Frederick Douglass Academy For Young Men, the latest educational tenant at the Historic Northern High School Building on Detroit’s North End

Educationally speaking, there’s something special about 9026 Woodward Ave. at Owen St., on Detroit’s North End.  Once the home of the storied Northern High School when it opened in 1916, the building, since August 2023, has been the home of the Frederick Douglass Academy for Young Men.

The Academy, with a student population of around 100, is touted as the only “all-male” school under the Detroit Public Schools Community District (DPSCD) banner.  The Academy, which provides a private school environment in an urban setting, is also the only “all-male college-preparatory” school in Michigan that is tuition-free.

Under the leadership of Dr. Willie L. White II, the principal has created a learning environment of achievement.  According to his “Meet the Principal” section on the Academy’s official website, the school’s National SAT scores increased from an overall mean score of 772 in  2016/17 to 842 the following school year.  During Dr. White’s tenure, the website reports that Douglass’ graduation rate has increased from 58% to 80%, and its ranking amongst DPSCD high schools has grown from 18th to 5th (according to School Quality/Success Index and Overall Index).  The Academy is recognized for its strong curriculum, which features a standout Drone program.

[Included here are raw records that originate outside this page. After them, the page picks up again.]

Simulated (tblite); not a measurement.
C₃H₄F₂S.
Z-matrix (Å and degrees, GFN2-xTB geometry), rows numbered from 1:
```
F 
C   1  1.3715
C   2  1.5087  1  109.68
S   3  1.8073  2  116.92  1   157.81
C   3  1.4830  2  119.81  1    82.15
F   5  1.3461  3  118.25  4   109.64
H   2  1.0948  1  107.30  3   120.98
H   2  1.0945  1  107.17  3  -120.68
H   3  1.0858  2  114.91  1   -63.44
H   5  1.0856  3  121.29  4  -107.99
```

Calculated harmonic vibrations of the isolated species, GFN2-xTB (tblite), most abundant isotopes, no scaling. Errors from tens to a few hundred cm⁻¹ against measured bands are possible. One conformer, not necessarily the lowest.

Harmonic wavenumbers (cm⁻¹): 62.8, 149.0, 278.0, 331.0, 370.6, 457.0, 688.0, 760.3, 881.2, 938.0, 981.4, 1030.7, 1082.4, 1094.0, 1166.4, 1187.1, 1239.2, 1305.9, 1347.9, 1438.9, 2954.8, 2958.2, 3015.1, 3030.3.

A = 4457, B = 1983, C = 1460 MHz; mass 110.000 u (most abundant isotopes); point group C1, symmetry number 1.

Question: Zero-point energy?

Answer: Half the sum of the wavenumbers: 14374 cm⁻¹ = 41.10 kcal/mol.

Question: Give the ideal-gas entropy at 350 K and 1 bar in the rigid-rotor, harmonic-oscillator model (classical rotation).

The Academy also posted:  We draw upon the expertise of our educators and work together to create models of outstanding achievement in every classroom.  By implementing high-quality instructional materials and transforming the academic culture in our schools, we challenge and inspire our students to thrive in the world. With a wide variety of academics and enrichment opportunities aligned with state standards, we support students in unlocking their potential as they extend their skills and talents beyond the classroom.

Aside from the Academy, the old Northern High School building is home to DPSCD’s Virtual School and Print Shop.  The building is also a central hub for STEAM (Science, Technology,  Engineering, Arts, and Mathematics) programs for students.  And it will also hold future District Board meetings.

While there is an acute focus on academic achievements at Frederick Douglass Academy for Young Men, athletically, the Hurricanes showed competitive grit to compete at the highest level by winning the 2021 Division-4 State Boys Basketball Championship.  The championship run  was led by 6-foot-6 guard-forward Pierre Brooks II (Mr. Basketball), coached by his father, Pierre Sr.  Pierre II, after two years of playing for Michigan State University, transferred to Butler University for the 2023-24 season.

The basketball court at the old Northern High has many great memories of stars who played at the school before elevating to college and even the NBA.  Among the Northern alums who played in the NBA include Derrick Coleman (New Jersey Nets, Philadelphia 76ers, Charlotte Hornets, Detroit Pistons), Sam Williams (Milwaukee Bucks), and Bill Buntin (Detroit Pistons, Indiana Pacers).  Northern also produced Marshall Dill, one of Detroit’s greatest native track & field stars who also  achieved national and international rankings in the sport.  In 1971, Dill held six Michigan High School Athletic Association titles and was named by the National Track and Field News Magazine as “High School Athlete of the Year.”

The North End high school also produced its share of legendary singers, including Motown great Smokey Robinson and his former Miracles singing partner Pete Moore.  In addition, the Queen of Soul, Aretha Franklin, attended Northern.  The late Ron Banks of the R&B group The Dramatics graduated from Northern High.

The late jazz pianist Tommy Flanagan is also a Northern alum, and there were many other jazz stars who came out of the North End school.  In addition, actress Marla Gibbs of the sitcoms 227 and The Jeffersons graced the halls of Northern High School for her junior year.  Academically, the school was the early training grounds for Dr. Alyce Chenault Gullattee, who became a noted physician and psychiatrist at Howard University.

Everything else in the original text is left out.